Related to Tails - Bug #12648: Deal with July 2017 false positive CI notifications Confirmed 06/07/2017
Related to Tails - Bug #12649: Deal with August 2017 false positive CI notifications Confirmed 06/07/2017
Related to Tails - Bug #12650: Deal with September 2017 false positive CI notifications Confirmed 06/07/2017
Blocked by Tails - Bug #11354: Disable Jenkins notifications on ISO build/test failure Resolved 04/15/2016

History

#1 Updated by intrigeri over 1 year ago

Next step is probably to clearly identify the blockers.

#2 Updated by intrigeri over 1 year ago

  • Blocked by Bug #11354: Disable Jenkins notifications on ISO build/test failure added

#3 Updated by intrigeri over 1 year ago

A first change we decided to make is to only send Jenkins ISO build/test failure notifications for Ready for QA tickets. This is a pre-requisite to re-enabling such notifications (except on base branches, of course). Note that #9719 has technical info that may be relevant for the implementation.

#4 Updated by intrigeri over 1 year ago

  • Blocked by deleted (Bug #11354: Disable Jenkins notifications on ISO build/test failure)

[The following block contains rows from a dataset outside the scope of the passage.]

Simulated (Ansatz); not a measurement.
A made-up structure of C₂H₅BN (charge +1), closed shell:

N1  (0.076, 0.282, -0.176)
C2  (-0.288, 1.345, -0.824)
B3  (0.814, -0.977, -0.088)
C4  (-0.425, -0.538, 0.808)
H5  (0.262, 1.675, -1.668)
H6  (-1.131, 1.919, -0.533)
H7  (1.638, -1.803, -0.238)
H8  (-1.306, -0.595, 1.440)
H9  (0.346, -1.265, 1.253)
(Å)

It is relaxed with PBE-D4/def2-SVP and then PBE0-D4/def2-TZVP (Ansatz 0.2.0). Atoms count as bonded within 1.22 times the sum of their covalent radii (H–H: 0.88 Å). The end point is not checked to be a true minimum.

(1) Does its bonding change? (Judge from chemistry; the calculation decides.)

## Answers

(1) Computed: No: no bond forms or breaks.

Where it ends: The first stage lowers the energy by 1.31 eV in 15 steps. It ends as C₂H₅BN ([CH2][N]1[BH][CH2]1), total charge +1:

#5 Updated by intrigeri over 1 year ago

  • Parent task set to #9614

#6 Updated by intrigeri over 1 year ago

  • Blocked by Bug #11354: Disable Jenkins notifications on ISO build/test failure added

#7 Updated by intrigeri over 1 year ago

  • Related to Feature #9719: Configure Jenkins notifications to Redmine added

#8 Updated by bertagaz about 1 year ago

  • Status changed from Confirmed to In Progress

As a first step, I'll do some stats on the last months build run to see if we can at least re-enable notifications for them.

#9 Updated by intrigeri about 1 year ago

What's the status / updated timeline on this front?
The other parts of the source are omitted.